The Second Peoples Summit of the Americas was held in 2001 in Quebec, Canada, once again in parallel to and in opposition to the one being held by the Presidents, and it represented an even greater milestone. This Second Peoples Summit was a leap forward and achieved an enormous social representativity given the participation of thousands of delegates from all the countries of the hemisphere. The accumulation of forces continued to advance. Notably this Summit became better known as the battle of Quebec - the most significant mobilization after the Battle of Seattle - because the opposition to the FTAA was demonstrated on the streets. They showered us with so much tear gas that it seeped into the official meeting place and almost closed down the governmental meeting. They were up above in the high part of the city while the Peoples Summit was held in the lower part. For all intents and purposes they were encircled by the popular sectors. Literally, those from below against those on high. The mobilizations that developed and culminated in a protest of more than 60 thousand people checkmated the official summit. At that moment in the official summit only the government of Venezuela, and to a lesser extent that of Brazil, worked to counter the hegemonic plans of the USA.

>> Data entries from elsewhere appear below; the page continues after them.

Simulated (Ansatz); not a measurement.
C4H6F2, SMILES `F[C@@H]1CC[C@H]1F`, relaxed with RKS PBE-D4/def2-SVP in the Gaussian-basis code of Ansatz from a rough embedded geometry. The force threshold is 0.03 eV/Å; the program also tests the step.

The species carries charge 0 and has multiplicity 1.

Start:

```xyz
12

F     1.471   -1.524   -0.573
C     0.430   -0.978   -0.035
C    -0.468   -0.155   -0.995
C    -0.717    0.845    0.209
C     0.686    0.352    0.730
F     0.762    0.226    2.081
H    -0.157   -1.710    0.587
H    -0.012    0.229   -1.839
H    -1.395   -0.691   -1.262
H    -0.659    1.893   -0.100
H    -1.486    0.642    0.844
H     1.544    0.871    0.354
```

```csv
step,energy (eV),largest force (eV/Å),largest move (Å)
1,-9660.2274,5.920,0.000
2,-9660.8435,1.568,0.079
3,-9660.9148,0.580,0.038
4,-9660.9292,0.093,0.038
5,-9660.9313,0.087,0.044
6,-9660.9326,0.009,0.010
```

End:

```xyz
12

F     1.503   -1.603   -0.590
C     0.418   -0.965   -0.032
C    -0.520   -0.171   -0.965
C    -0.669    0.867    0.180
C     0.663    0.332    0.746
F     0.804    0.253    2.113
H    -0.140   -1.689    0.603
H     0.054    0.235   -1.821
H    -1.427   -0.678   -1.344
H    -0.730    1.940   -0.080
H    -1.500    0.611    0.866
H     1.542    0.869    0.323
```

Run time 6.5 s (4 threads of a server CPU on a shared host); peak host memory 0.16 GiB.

In Quebec, with regard to the HSA, a common understanding was reached that the FTAA could not be ‘fixed’, that is to say a clearly oppositional/alternative vision to this hemispheric “free trade” project (given that up until this point some in the union movement had been wavering). As the events in Quebec demonstrated there was a growth in the capacity for taking action along with a greater social representativity based on the growing participation of social and national actors that had not here to for been involved in this struggle. In the months following Quebec this trend proved to be increasingly significant.
The Peoples Summits of the Americas were key moments not only in confronting this neoliberal paradigm but also in the accumulation of strength by grass roots forces, as would be confirmed in Mar del Plata a few years later on.
c) The Popular Consultation and the Continental Campaign. In Quebec, despite the significant advances, we decided that the great degree of representativity that had been achieved was not enough, that the information about and the struggle against the FTAA had to reach ever broader sectors of the population, organizations membership base, and that we should promote a greater involvement by members of the population so that their voices could be heard directly and not only through their organizational representatives. To that end we decided to launch an initiative known as the Continental Popular Consultation that would help us, and also oblige us, to meet our previous objectives, and gain legitimacy in their eyes. A Continental Popular Consultation ensuring that it would be the people, excluded until now, who would decide.
In going forward later on with preparations for this Consulta it became obvious that it would not be possible to pull off a continental level plebiscite or facsimile within the given timelines, so it was reframed as a flexible, longer term process. In the end, the process was not only flexible and diverse, but also uneven in terms of results.
Discussion around this initiative led to underlining the necessity of not only holding a consultation but also about a full campaign to be built around it. This led to the launch of both national and hemispheric organizing initiatives that allowed for a greater number of social forces in each country to be involved which in turn led to the the creation of the Continental Coordination for the Campaign against the FTAA. In large measure it was built on the HSA’s structures but included more networks, organizations and countries, and it brought about a much more active dynamic. However it also meant that there was a fair degree of overlap, ambiguity or even duplicity, or a certain ‘schizophrenia’ according to some, between the role of the Campaign and that of the HSA.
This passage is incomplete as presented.